I think I may have finally resolved this issue. It seems I had two CUDA versions installed: 10.1, and 10.2. My installation was pointing to the 10.2 version. After uninstalling all the other other versions and having only 10.1 I was able to finally train more than once without issues. I will run a couple more tests. Bottom line: After uninstalling all my previous CUDA/CUDNN versions and reinstalling the correct ones, it seems to have resolved the issue.
@sushreebarsa I am testing right now with CUDNN 8.1.1 and CUDA 11.0. I will report back shortly.
Actually, I had the correct driver version installed (the one in the link you sent). I confused the new driver update message with the version installed. I am still at 6 seconds even after uninstalling nvidia-440…
Same for me. 2.4 was core dumping and I had to install 2.3.1 but it was CPU version. If I get it to work with the GPU I will let you know.
But man, after all these months, finally a solution with the above problem! Today is the first time I can train with no issue for hours!
@ion-elgreco I’m not aware of a good reason how the training could become slower after enabling mixed precision… Initial graph building, yes.
Do I understand correctly that you’re also running TF2.3 right now inside this new desktop with a Ryzen CPU, and just switching between active CUDA version? So the TF2.3 is not crashing and TF2.4 does with the exact same hw and software conf.

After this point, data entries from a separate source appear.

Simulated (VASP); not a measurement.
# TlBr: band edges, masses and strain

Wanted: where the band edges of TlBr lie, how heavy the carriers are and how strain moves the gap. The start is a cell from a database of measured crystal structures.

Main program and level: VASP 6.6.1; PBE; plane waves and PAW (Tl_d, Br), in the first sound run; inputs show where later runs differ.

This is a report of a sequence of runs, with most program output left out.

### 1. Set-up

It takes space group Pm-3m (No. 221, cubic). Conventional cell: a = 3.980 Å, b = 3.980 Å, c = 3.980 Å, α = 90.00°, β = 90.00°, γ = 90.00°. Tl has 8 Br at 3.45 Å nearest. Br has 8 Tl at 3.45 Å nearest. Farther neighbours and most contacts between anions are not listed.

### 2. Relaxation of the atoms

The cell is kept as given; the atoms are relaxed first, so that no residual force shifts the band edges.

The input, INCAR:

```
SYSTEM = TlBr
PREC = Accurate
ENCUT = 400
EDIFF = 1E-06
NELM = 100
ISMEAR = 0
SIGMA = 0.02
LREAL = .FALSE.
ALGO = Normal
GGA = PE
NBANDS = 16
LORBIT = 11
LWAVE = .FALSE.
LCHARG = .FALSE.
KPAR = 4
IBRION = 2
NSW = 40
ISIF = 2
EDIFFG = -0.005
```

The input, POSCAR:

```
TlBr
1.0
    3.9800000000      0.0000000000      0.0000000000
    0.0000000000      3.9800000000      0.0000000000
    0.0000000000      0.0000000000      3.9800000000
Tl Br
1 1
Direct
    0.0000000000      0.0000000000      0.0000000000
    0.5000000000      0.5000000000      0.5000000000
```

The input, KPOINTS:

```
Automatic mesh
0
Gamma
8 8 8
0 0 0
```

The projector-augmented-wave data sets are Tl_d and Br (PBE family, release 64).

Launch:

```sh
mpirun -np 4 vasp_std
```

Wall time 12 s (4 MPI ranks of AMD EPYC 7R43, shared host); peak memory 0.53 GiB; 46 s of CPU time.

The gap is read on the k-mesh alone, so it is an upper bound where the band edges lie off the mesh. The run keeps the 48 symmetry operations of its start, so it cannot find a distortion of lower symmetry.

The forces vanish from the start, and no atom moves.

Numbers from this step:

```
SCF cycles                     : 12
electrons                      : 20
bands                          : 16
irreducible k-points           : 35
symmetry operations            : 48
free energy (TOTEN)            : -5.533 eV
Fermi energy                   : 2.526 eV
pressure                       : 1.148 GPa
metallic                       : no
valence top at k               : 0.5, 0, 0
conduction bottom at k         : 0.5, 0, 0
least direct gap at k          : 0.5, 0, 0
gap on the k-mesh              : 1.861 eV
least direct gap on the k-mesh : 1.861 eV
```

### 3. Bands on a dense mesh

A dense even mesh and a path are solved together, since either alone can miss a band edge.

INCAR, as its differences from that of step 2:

Couldn’t rule out the HW issue as well, this one is from pytorch, but still relevant. https://discuss.pytorch.org/t/runtimeerror-cudnn-status-internal-error-when-l-run-the-program-for-a-second-time/2960/4
As there can be many causes for CUDNN_STATUS_INTERNAL_ERROR, the only pragmatic way to help here, is to also provide the dataset (processed enough to not cause the legal issues), that would be as small and compact as possible to reproduce the issue with TF2.4. Also include the affected version info etc. Might be worth opening as a separate issue, as the cause seems to be different from the one from @nectario.
I noticed a comment of using conda. To be 100% clean, I’d definitely try to reproduce this also with a clean venv install with pip. Smth like
I believe it’s been acknowledged but this issue is unique as it’s hard to reproduce. If they try to reproduce this on any cloud machine it will never happen. It requires these consumer based graphics cards. Like I have a Titan V or an RTX 3080 which you have. It’s good that we are keeping this thread “warm”
I hope someone from TensorFlow can update us here if they are investigating it on what is causing it.
My resolution for now: I reduced the number of epochs. When it fails, I load the last saved weights and continue on.